Monday, May 15, 2017 10:39:41 AM
May 12, 201711:46 AM
Oil bulls, take heart! U.S. drillers have dramatically reduced their hedging activity, a move that could portend a break in the production gains that have upended global crude prices.
The relative cost of options protecting against a drop in West Texas Intermediate crude has fallen to its lowest since August, thanks to a big drop in producer hedging, Societe Generale SA said on Friday. The so-called put skew for contracts delivered a year from now — weighing the difference in value between bullish and bearish options — fell to just below 6 percentage points, after rising above 8 points in February.

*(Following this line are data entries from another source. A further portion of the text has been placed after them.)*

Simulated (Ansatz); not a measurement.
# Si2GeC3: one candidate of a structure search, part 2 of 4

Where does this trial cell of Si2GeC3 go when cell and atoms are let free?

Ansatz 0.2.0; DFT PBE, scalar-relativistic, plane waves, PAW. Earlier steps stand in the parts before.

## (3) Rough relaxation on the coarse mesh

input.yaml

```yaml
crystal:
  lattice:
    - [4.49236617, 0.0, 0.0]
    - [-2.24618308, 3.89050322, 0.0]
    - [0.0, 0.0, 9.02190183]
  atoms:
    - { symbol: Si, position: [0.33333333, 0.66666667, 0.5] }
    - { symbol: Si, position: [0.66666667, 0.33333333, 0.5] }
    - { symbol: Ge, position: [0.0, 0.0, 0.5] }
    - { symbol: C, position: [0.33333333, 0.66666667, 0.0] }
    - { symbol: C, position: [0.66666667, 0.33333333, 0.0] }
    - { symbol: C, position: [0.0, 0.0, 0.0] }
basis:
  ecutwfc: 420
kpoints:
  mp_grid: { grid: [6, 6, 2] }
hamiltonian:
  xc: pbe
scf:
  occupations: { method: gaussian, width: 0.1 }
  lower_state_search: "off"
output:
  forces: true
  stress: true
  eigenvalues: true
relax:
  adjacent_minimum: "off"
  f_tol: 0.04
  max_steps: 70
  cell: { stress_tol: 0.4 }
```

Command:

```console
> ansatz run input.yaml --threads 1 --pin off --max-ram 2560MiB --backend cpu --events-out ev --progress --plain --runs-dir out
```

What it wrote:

Hedging contracts lock in payments for future production. U.S. drillers signed onto such agreements in droves late last year, after an OPEC-led deal to cut output raised prices. The Catch-22 is that the guarantees gave drillers the security to boost output, undercutting the rally. Now, futures have languished to the point that the industry’s favorite financial safeguard no longer makes economic sense.
The fall in WTI 2018 swap prices have made it “unattractive for most U.S. shale oil producers to hedge,” Jesper Dannesboe, a London-based commodity strategist for SocGen, wrote in Friday’s report. Unless oil prices rally meaningfully, that will continue, he said.
Changes in drilling-rig counts on the ground tend to follow a few months after shifts in hedging activity, since many shale companies prefer to hedge new production before committing to more spending, Dannesboe said.
“In other words, the recent decline in WTI prices may, if maintained, over time cause U.S. oil production growth to slow meaningfully,” he wrote.
WTI crude for June delivery rose 7 cents to $47.90 a barrel at 9:26 a.m. Friday on the New York Mercantile Exchange, after the U.S. reported a steeper-than-expected drop in crude inventories.
STANDING PAT
In quarterly earnings reports over the past month, oil companies indicated they’d chosen to stand pat with their hedges this year, after the surge at the end of 2016. Apache Corp. and Anadarko Petroleum Corp., two of the most active hedgers last year, hadn’t added significant new contracts as of the end of the quarter, for example.
“Given that oil prices have declined so far in 2017, I would imagine that there was a deceleration in hedging activity,” Peter Pulikkan, a Bloomberg Intelligence analyst in New York, said in an interview.
Still, drillers are also forging ahead with plans to increase production, in part thanks to the financial cushion provided by existing hedges. Pioneer Natural Resources Co., one of the most prolific actors in Texas’ Permian shale basin, has contracts in place for 85 percent of its expected oil and natural gas output this year, the company said on a May 4 conference call.
Pioneer has already hedged more than 20 percent of next year’s oil production and 15 percent of its gas volumes for 2018 as well, Chief Executive Officer Tim Dove told analysts on the call. Parsley Energy Inc., Devon Energy Corp. and RSP Permian Inc. also said they either had 2018 hedges in place or were planning to add them.
That’s likely to continue complicating the the oil market. OPEC members plan to meet in Vienna on May 25 to discuss additional production cuts that could resuscitate oil prices. Dove, on his call, said he sees it as his next opportunity to lock in hedges.